The parts of the roll die assembly 12 are shown in FIGS. 2-9A. Referring to FIGS. 2-6, the assembly 12 includes a die 14 having a main body portion 15. A mounting flange 20 projects radially from the body 15 to hold the die 14 inside a cover 80, described below. A nose 16 projects axially outwardly from the outer radial face of the body 15. The nose 16 has an inner frustoconical portion and an outer ridge portion which together form a roll die surface 18. The hollow cylindrical end 106 of the insert 102 is formed against this roll die surface 18, as shown in FIG. 4. Four circumferentially spaced rectangular feet 22 project axially inwardly from the inner radial surface of the die 14. An axial opening 24 extends through the body 15 of the die 14 and the center of the nose 16. An annular groove 28 is formed on the inner radial surface of the body 15 surrounding the axial opening 24. This groove 28 provides a spring abutment for a spring 88. A plurality of holes (not shown) for guide pins are also formed on the inner radial surface. Preferably, four such holes are provided for two guide pins 48. The four holes facilitate positioning of the die 14 relative to the guide pins 48.
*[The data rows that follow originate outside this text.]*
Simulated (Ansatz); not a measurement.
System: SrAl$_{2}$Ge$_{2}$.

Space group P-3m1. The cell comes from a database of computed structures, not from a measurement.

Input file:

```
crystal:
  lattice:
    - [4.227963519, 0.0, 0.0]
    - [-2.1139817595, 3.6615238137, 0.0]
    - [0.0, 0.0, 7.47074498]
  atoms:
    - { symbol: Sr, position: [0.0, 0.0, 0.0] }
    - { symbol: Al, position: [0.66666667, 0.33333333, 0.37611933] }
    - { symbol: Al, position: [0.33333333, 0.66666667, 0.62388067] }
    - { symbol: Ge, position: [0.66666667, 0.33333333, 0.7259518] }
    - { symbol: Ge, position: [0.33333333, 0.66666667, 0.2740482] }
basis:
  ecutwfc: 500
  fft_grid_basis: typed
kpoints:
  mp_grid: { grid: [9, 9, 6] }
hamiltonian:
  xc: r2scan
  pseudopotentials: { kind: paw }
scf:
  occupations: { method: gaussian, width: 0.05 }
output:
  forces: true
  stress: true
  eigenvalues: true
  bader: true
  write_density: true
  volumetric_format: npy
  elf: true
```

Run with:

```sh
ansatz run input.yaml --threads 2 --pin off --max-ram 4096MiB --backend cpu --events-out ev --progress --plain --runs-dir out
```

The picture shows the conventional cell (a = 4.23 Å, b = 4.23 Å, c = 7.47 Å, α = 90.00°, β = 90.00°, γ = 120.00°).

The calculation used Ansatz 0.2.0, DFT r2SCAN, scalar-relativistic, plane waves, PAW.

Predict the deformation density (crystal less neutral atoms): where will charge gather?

The assembly 12 also includes a pilot pin 32. The pin 32 has a cylindrical axially outer portion 34 with a tapered end. In the assembled die assembly 12, the outer portion 34 projects axially outwardly from the center of the nose 16, as shown in FIGS. 1 and 3-5. The pin 32 has an enlarged diameter portion that forms a cylindrical abutment surface 36. The diameter of the pin 32, moving in an axially outward direction, reduces gradually from the maximum diameter of the abutment surface 36 to the diameter of the axially outer portion 34. The reduced diameter portions between the outer portion 34 and the abutment surface 36 form a frustoconical cam surface 38. Axially inwardly of the abutment surface 36, the pin 32 has an inwardly tapering frustoconical surface, and then two generally cylindrical portions. A shoulder 40 is formed between the two cylindrical portions and provides a spring abutment for a spring 62.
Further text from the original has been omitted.